Cassie Majestic, MD
Kristi L. Koenig, MD
Photo Credit: Tony Coppolino Fire Chief, Fountain Valley Fire Department
Wildfires are an annual expected disaster in Southern California due to the intense heat, drought, and powerful winds. While wildfires can be classified “natural” disasters due to their prompting by lightning, sparks from rock fall, or spontaneous combustion, they are frequently not a natural occurrence. Human activity is commonly involved in wildfires and involvement includes arson, sparks from equipment, cigarette sparks, campfires left burning, and the effects of deforestation and global warming.

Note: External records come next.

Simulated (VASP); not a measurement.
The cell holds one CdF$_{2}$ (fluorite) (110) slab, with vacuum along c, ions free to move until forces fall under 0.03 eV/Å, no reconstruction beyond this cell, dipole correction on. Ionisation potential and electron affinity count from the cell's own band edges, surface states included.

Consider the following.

The heat wave and severe Santa Ana wind conditions in early May 2014 caused an eruption of wildfires in San Diego County including Carlsbad, Oceanside, San Marcos, and areas of Camp Pendleton, a military base. The aftermath of the fires in San Diego County included evacuation for thousands of people, loss of property, injuries, and one documented fatality. In addition to direct damage from the fires, they indirectly prompted health advisories in both Orange and Los Angeles counties secondary to emission of significant amounts of smoke. Only recently have firefighters been able to contain the wildfires that burned across California in early May, part of this success due to the onset of cooler temperatures. While some of the fires have been deemed accidental, others are still under investigation.
A little known fact is the origin of the Incident Command System (ICS)– a critical tool for the management of a large scale threat such as a wildfire in a densely population area. FIRESCOPE, or FIrefighting REsources of Southern California Organized for Potential Emergencies, is a system that was developed in 1972 after a massive set of wild fires in the Southern California region that led to the need for resources from multiple jurisdictions. This program is designed to improve efficiency and arrangement of various fire services when responding to disasters. The primary organization of FIRESCOPE is to provide mutual aid, and facilitate cooperation between multiple fire stations and personnel. The concept of mutual aid involves an incremental system of mobilization of resources. Specifically, additional fire services are mobilized to the area in need without severe depletion of rescue defenses outside the disaster area. Typically this mobilization occurs in ascending order from local to county to region to inter-region. A large portion of the program includes the ICS, which is a flexible system that helps coordinate procedures for those on-site, and aids in control of the operations. The occurrence of such a disaster therefore provides a unique opportunity for firefighters, healthcare workers, and law enforcement personnel to work together in organizing a plan of resolution.
With a well-rehearsed ICS in place such as is the case in Southern California, wildfires are much more manageable. The ICS includes procedures for accepting mutual aid and allows for appropriate organization and communication during a time where many personnel are needed for successful disaster management.